Overview

Welcome to Data Stack Academy's Data Engineering Bootcamp!

In this course, you'll learn everything you need to know to be a well-seasoned Cloud Engineer: the Python programming language, automation with Airflow, SQL, Spark, Pandas, Google Cloud Platform (GCP) services, and more. We have specifically chosen Google Cloud over other cloud platforms because we believe GCP offers the best combination of services in the data engineering space, and because the GCP services are the closest to their open source Big Data counterparts. Nowadays, nearly all applications run on the cloud.

With this program, you'll learn all the necessary skills to start a career in Data Engineering. It will be challenging at times, but we're confident you'll find it enjoyable and rewarding, too. You're about to take the first step in a life-changing journey. Let's begin!

What is Data Engineering?

You are no doubt aware that we live in a world that is inundated with data, and that the amount of data is growing very rapidly. According to one typical prediction, there will be 175 zettabytes (10²¹ bytes, or a trillion gigabytes) of data in the world by 2025. There has been a growing awareness of the need to collect and leverage data for business, research, and decision-making, and in an increasingly digital world, data has become the single most valuable asset for many businesses.

But the amount of data has grown faster than the number of people who have the skills to work with it. Now that it is becoming common for companies to deal not just with terabytes of data, but with petabytes and more, new tools and techniques are required to efficiently deal with such staggeringly large quantities of information.

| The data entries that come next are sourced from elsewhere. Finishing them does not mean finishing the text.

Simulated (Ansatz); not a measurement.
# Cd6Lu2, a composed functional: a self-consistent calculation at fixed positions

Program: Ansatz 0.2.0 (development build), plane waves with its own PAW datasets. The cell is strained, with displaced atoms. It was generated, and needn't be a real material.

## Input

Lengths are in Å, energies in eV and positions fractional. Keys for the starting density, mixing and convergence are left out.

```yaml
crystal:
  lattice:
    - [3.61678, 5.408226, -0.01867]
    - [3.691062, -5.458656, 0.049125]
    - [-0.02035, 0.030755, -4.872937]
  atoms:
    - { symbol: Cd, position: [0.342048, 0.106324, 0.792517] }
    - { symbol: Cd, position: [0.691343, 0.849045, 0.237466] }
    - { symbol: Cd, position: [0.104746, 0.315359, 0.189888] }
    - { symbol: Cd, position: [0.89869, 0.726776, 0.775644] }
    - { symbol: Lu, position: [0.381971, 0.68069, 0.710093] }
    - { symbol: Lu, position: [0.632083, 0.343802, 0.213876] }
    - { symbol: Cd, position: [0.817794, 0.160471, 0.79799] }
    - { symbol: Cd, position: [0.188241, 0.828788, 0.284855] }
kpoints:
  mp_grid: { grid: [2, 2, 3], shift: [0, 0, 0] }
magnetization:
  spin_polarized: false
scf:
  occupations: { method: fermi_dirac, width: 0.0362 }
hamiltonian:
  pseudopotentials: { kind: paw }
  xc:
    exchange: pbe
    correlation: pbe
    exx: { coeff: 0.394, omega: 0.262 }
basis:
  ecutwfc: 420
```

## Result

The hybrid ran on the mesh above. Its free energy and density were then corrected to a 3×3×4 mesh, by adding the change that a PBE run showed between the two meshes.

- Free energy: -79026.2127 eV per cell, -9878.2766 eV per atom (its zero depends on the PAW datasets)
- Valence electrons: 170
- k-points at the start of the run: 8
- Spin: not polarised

Data Engineers are responsible for managing an organization's data from ingestion, through various kinds of processing, to its eventual consumption by data scientists/analysts or end users. One of the reasons for the rapid rise of data engineering as a field is that in the last few years, as data science received a lot of attention, many organizations started to realize that for data scientists and analysts to be effective, they require a well-developed data infrastructure which enables them to easily access the data they need. Developing and maintaining that infrastructure is the job of the data engineer.

The tool stack used by data engineers is large, and includes programming, databases and SQL, APIs, containerization, and numerous cloud tools for orchestration, data processing, serverless architecture, streaming, and data visualization.Everything you learn in this class, and the skills that you will use as a data engineer, depends on developing a solid foundation in programming. And because Python has become unquestionably the dominant language for data professionals, the course will focus on developing and reinforcing your Python skills.

Course Overview

This section describes key concepts on how this course is designed and how it is intended to be followed. Please read this section thoroughly and in its entirety.

Forking the Git Project

All the instructions, exercises, and lessons for this course is included in our git repo:

https://github.com/datastackacademy/data-engineering-bootcamp.git

In order to easily follow the lesson while working on your own exercises, please fork the repo.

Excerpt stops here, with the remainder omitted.